I am in the middle of what feels like a giant paradox of parenthood. I feel pushed and pulled in a hundred directions as a mom. I have kids in varying stages who need me in different ways, and I don't always know how to be the right mom for each person. The biggest weight recently has been the disconnect I feel from my baby.
He will be 21 months next week and he knows four words. Four. Ma, Da, Yeah, No. He doesn't always say them consistently. There is so much grunting and screaming and crying, and it's become a major source of frustration for both of us. This week he's decided to start throwing everything in the toilet, and I feel like I'm losing my mind. He got ear tubes almost a month ago, and while I realize there were probably hearing issues factoring into his speech that the tubes will help with, I want a quick fix. A month feels like long enough for him to start talking, right? (obviously, I know it doesn't, but oh how I wish it did)

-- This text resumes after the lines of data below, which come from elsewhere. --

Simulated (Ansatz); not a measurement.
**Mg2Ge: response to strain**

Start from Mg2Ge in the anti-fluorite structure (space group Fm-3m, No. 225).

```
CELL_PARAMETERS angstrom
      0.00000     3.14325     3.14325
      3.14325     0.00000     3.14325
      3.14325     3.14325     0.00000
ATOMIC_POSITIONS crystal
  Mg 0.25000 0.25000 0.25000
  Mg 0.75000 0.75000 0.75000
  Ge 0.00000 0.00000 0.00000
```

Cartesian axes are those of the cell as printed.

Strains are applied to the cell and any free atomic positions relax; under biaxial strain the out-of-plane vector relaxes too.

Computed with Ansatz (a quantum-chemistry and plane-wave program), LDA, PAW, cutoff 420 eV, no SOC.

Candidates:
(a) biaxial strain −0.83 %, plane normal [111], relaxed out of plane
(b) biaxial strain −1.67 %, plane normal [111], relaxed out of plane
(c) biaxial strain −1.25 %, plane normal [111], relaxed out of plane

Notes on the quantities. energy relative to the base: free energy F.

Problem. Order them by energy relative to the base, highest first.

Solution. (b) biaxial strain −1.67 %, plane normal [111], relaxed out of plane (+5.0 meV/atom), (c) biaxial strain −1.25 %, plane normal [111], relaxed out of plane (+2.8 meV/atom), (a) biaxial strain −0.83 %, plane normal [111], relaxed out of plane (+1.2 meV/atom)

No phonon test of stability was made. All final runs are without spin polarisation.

My time as a mom has taught me that families can only move as quickly as the slowest member. While the pace of life is getting faster with some of my kids, I feel mired down by a one year old. Although he feels like a whirling dervish and it seems like he's moving quickly, he's really not. I have always been the mom to relish slow days with my kids, but I think it's the push and pull that makes me kind of resent them instead. We have very few slow days home together. I'm busy taking Charlie back and forth to tutoring, taking Nellie to dance, driving preschool carpool, trying to fit in visits to my dad, doctor/dentist/ortho appointments for 7 people, phone calls, errands for groceries and school projects and a million other things, oh yeah, and clean the house and cook and do dishes and laundry with a tornado following along behind me. If we have a slow day at home, it's usually because I'm letting go of one of the many things listed above that I should be doing. Slow days often don't come without guilt. Writing this makes me realize he could definitely use more slow days at home, but I'm not sure how to work those in.
Coupled with all of the feelings of frustration is a weight of sadness. Wes is very likely our last baby, but I feel like I'm wishing away my days with him. The frustration has crowded out the joy, and I feel like the moments I enjoy him are few and fleeting. He cuddled with me for a minute, a rare treat, before his nap today. I watched his eyes fighting to stay open as we rocked. I let it soak in. I know the times I have left in this stage of motherhood are coming to a close. Thinking about it shatters me because I love having babies. I have loved having a family. I love watching my kids grow and learn. I love seeing their successes and helping them through the hard parts. I can't imagine doing anything else right now.
And so, the paradox. My emotions are at opposite ends of the spectrum, with love and gratitude and guilt and sadness and frustration all taking turns at center stage. I know (at least I hope, but I think on number five I can say I know) that a few months from now I'll come back and read this and things will have changed. Things come to pass, not to stay.